December 4th, 2003

caillebotte_man at his window

Late Again

The clouds are returning after a single clear day, most of which I missed due to waking up too late. They began gathering before the moon set, and made for a pleasant skyscape, reflecting the light from their drifting shapes. But I fear the rain will return before the leaves have dried sufficiently to be easily raked. In any case, I may not have time to rake them this afternoon, as I will probably sleep too late again (given that it is already past six o'clock and I show no sign of being tired) and, whenever I wake, I'll need to waste time on errands to the other side of town, and by the time I return no daylight may be remaining. Short days are the curse of December, but the long nights are so deeply peaceful! And isn't it great not to be hot, Sluggo? (He says "yes.")
caillebotte_man at his window

Dealt With

Late Thursday afternoon is a good time to do banking. The carpeted expanse is almost empty, and so quiet you can hear every not of the tinned music spilling from the speakers in the acoustic tiled ceiling. (This last is not a perk -- just something I noticed.) A couple of bored tellers were sitting there, doing things with their computers, probably nothing to do with banking. Maybe they were updating their LiveJournals. But I was in and out in five minutes, enough time for the stormy gray afternoon to fall into dim evening. Then up the old main street with its shop windows full of Christmas lights, and through the narrow roads crowded by looming ponderosas, headlights of passing cars reflecting in the wet pavement and illuminating the shiny swags of utility wires. I like riding on rainy nights.

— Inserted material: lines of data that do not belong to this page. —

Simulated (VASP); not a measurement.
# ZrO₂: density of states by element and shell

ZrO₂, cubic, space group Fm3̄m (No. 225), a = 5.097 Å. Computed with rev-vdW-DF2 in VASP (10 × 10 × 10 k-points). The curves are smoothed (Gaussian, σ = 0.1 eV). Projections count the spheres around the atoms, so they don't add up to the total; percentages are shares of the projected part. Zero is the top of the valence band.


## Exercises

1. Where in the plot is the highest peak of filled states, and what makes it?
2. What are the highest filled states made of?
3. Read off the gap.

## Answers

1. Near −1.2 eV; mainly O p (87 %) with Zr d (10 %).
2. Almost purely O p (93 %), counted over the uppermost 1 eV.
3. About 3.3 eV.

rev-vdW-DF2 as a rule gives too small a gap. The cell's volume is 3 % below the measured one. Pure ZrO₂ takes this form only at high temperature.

But, as I suspected, late waking and errands prevented me from raking the leaves, and now they spread in a sodden mass that completely hides the lawn. Almost all the leaves have left the oaks and dogwoods, and they lie in brown patches along the streets. A bit of color remains here and there on hardier specimens, but autumn this year has been quick to pass. I can smell its last breath on the cold night air. The mulberry tree, of course, remains as defiant as ever, and still sports many green leaves among the yellow which still cling to its branches. When I see how many already cover the ground, I wonder at the profligacy of a tree that as yet looks almost fully clothed. If mulberry trees grew money, there would be hyper inflation every fall.

There was another paragraph here, but it went off into a stupid rant, so I deleted it. I don't want to come back and read that some day, if I ever come back to read any of this journal. So far, I haven't. Uh... have I missed anything?